Skip to main content

GenArena Arena Evaluation - VLM-based pairwise image generation evaluation

Project description

GenArena

A unified evaluation framework for visual generation tasks using VLM-based pairwise comparison and Elo ranking.

arXiv Project Page Leaderboard Hugging Face

Abstract

The rapid advancement of visual generation models has outpaced traditional evaluation approaches, necessitating the adoption of Vision-Language Models as surrogate judges. In this work, we systematically investigate the reliability of the prevailing absolute pointwise scoring standard, across a wide spectrum of visual generation tasks. Our analysis reveals that this paradigm is limited due to stochastic inconsistency and poor alignment with human perception. To resolve these limitations, we introduce GenArena, a unified evaluation framework that leverages a pairwise comparison paradigm to ensure stable and human-aligned evaluation. Crucially, our experiments uncover a transformative finding that simply adopting this pairwise protocol enables off-the-shelf open-source models to outperform top-tier proprietary models. Notably, our method boosts evaluation accuracy by over 20% and achieves a Spearman correlation of 0.86 with the authoritative LMArena leaderboard, drastically surpassing the 0.36 correlation of pointwise methods. Based on GenArena, we benchmark state-of-the-art visual generation models across diverse tasks, providing the community with a rigorous and automated evaluation standard for visual generation.

Quick Start

Installation

pip install genarena

Or install from source:

git clone https://github.com/ruihanglix/genarena.git
cd genarena
pip install -e .

Initialize Arena

Download benchmark data and official arena data with one command:

genarena init --arena_dir ./arena --data_dir ./data

This downloads:

  • Benchmark Parquet data from rhli/genarena (HuggingFace)
  • Official arena data (model outputs + battle logs) from rhli/genarena-battlefield

Environment Setup

Set your VLM API credentials:

export OPENAI_API_KEY="your-api-key"
export OPENAI_BASE_URL="https://api.example.com/v1"

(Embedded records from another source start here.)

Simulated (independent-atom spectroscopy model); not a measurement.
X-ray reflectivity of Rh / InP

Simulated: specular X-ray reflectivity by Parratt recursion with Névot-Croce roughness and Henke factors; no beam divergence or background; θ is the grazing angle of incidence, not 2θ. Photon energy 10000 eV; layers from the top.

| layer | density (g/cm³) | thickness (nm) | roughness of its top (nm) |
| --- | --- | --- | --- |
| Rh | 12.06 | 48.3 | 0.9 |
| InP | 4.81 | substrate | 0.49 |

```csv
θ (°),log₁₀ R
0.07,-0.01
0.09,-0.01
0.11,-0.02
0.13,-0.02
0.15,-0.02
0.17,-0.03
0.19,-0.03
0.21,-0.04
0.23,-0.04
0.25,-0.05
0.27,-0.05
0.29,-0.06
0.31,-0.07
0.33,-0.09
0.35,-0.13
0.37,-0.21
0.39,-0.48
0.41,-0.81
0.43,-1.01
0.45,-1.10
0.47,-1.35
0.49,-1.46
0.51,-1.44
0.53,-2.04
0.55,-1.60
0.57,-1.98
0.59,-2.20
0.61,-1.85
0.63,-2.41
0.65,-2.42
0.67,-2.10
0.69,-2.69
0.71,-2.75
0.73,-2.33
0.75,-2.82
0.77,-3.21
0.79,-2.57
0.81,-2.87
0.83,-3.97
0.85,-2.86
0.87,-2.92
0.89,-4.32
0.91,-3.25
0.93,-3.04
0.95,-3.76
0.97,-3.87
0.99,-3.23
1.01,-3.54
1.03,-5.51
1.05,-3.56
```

For multi-endpoint support (load balancing and failover), use comma-separated values:

export OPENAI_BASE_URLS="https://api1.example.com/v1,https://api2.example.com/v1"
export OPENAI_API_KEYS="key1,key2,key3"

Run Evaluation

genarena run --arena_dir ./arena --data_dir ./data

View Leaderboard

genarena leaderboard --arena_dir ./arena --subset basic

Check Status

genarena status --arena_dir ./arena --data_dir ./data

Running Your Own Experiments

Directory Structure

To add your own model for evaluation, organize outputs in the following structure:

arena_dir/
└── <subset>/
    └── models/
        └── <GithubID>_<modelName>_<yyyymmdd>/
            └── <model_name>/
                ├── 000000.png
                ├── 000001.png
                └── ...

For example:

arena/basic/models/johndoe_MyNewModel_20260205/MyNewModel/

Generate Images with Diffgentor

Use Diffgentor to batch generate images for evaluation:

# Download benchmark data
hf download rhli/genarena --repo-type dataset --local-dir ./data

# Generate images with your model
diffgentor edit --backend diffusers \
    --model_name YourModel \
    --input ./data/basic/ \
    --output_dir ./arena/basic/models/yourname_YourModel_20260205/YourModel/

Run Battles for New Models

genarena run --arena_dir ./arena --data_dir ./data \
    --subset basic \
    --exp_name yourname_YourModel_20260205

GenArena automatically detects new models and schedules battles against existing models.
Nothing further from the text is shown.